It is to be noted that it is better to find good features than overtuned algorithm.
We can use the test CV period to validate (or not) if our previous feature engineering / tuning have some positive effect on the future. And maybe conclude that it will be also the case for after (production usage)
results1 = model1.fit_predict(data, cv_dates=cv_test, **data_config)
results1 = tsb.TSRegressor.get_result(data, results1, metric="mape", **data_config)
results3 = model3.fit_predict(data, cv_dates=cv_test, **data_config)
results3 = tsb.TSRegressor.get_result(data, results3, metric="mape", **data_config)
traces = [
go.Scatter(x=results1.index, y=results1.forecast, name="model1"),
go.Scatter(x=results3.index, y=results3.forecast, name="model3"),
]
fig= go.Figure(data=traces, layout=layout)
py.offline.iplot(fig)
We can see that on the last CV period, the MAPE improvement is globaly there (even if short term could need some investigation)
We can suppose that the feature engenering & tuning should give better for the future (even if it's not completly sure with distribution drift)
results = model3.fit_predict(data, **data_config)
traces = [
go.Scatter(x=data.date, y=data.volume, name="data"),
go.Scatter(x=results.date, y=results.forecast, name="forecast"),
]
py.offline.iplot(traces)
It is important to note that we tuned and make feature engenering for 12 step ahead algorithm at the same time for this example.

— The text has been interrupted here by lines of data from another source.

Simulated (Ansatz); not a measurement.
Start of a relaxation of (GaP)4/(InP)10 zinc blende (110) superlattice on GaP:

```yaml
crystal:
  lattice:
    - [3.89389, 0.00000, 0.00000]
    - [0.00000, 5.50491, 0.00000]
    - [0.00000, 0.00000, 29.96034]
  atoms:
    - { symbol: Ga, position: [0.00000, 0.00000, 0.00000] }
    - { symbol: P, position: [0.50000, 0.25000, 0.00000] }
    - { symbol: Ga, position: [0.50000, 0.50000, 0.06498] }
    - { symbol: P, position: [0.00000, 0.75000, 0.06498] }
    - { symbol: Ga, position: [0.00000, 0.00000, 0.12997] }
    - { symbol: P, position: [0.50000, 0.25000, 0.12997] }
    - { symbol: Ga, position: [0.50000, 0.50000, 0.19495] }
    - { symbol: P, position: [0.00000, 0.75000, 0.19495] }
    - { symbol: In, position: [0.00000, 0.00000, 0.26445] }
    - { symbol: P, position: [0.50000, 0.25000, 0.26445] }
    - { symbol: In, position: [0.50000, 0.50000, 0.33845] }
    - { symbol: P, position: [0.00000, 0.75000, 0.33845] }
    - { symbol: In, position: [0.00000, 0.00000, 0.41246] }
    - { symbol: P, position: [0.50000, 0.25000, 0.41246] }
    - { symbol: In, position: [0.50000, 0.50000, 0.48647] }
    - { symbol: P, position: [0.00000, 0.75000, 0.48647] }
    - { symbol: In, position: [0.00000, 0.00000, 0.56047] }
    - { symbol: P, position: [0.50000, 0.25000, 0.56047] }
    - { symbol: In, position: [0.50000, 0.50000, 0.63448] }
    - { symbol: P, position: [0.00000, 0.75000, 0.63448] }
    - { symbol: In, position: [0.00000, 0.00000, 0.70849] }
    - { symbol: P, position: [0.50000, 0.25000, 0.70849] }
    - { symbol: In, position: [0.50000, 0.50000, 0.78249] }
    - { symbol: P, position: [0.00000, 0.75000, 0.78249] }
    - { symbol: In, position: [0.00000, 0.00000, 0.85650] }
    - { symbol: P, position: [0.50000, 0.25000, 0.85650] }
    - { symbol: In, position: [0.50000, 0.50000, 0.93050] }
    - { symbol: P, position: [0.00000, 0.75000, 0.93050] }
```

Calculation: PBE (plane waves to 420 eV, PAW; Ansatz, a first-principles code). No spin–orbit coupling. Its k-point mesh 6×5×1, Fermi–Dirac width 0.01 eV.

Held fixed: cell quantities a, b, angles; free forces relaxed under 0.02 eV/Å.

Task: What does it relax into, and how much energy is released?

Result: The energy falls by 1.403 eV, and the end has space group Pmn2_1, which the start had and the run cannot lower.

Tsboost creates independant step forecasts, so each horizon can have it's own feature engineering & tuning without affecting the other horizons.
If we only need a 3 months steps ahead algorithm for example, we can set horizons like this:
model = tsb.TSRegressor(horizons=[3])
you could also do batches of horizons:
model = tsb.TSRegressor(horizons=[3,4,5])